Heat is subjective and a sauce maker needs to really know the market. If the Market is Dumb then that's how the sauce should be scaled.
After (way too many years in 2 different markets selling salsa.....) the ratios are still the same
25% of the fresh salsa I sell is mild. Meaning ABSOLUTELY TOTALLY MILD. Not one single hot pepper in it. Fresh Veggies, spices, that's it.
+50% of the fresh salsa I sell is Medium. Has a little jalapeno. It's at the heat scale of 3-4 for general and 1.5 for chileheads.
25% of sales is HOT salsa, which has the jalapenos in it and a bit of habanYERO. (jus yanking the chain,
). It's about a 5 for chileheads and 8 for GP.
The last little bit is the Scorcher. That's maybe 5 units out of 120. Scorcher is about 9 for GP and 6-7 for chileheads.

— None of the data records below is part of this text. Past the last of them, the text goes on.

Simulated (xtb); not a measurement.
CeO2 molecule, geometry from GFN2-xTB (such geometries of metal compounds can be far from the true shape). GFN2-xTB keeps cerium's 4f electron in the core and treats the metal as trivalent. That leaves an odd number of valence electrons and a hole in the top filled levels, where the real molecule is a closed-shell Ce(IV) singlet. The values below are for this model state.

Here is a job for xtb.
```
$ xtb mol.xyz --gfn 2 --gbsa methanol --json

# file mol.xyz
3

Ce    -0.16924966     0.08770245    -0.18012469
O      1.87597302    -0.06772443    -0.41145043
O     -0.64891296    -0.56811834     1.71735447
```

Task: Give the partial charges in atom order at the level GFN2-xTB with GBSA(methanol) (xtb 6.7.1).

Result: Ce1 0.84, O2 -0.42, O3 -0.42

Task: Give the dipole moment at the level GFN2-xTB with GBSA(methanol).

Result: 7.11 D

Those ratios have been consistent for almost 20 years. Most who hang around here on THP and on other chile forums are in the Hot and Scorcher range, which is the minority of the market.
For the general public that I interacted with, most considered Tabasco as "pretty spicy". So I based my heat scale ratings on how hot the salsa is compared to Tabasco.
"Chileheads" as Boss talks about are only 25% of my salsa market. Dumbed-down neighbors are 75% of my market. Who should I cater to with fresh salsa?
Why is Tapatio's and Valentinos so popular? They are mild sauces with a bit of a bite, makes customers feel like they're chileheads...... (75% of my sales are Mild and Medilum......)
EDIT- does this mean this thread has been hijacked?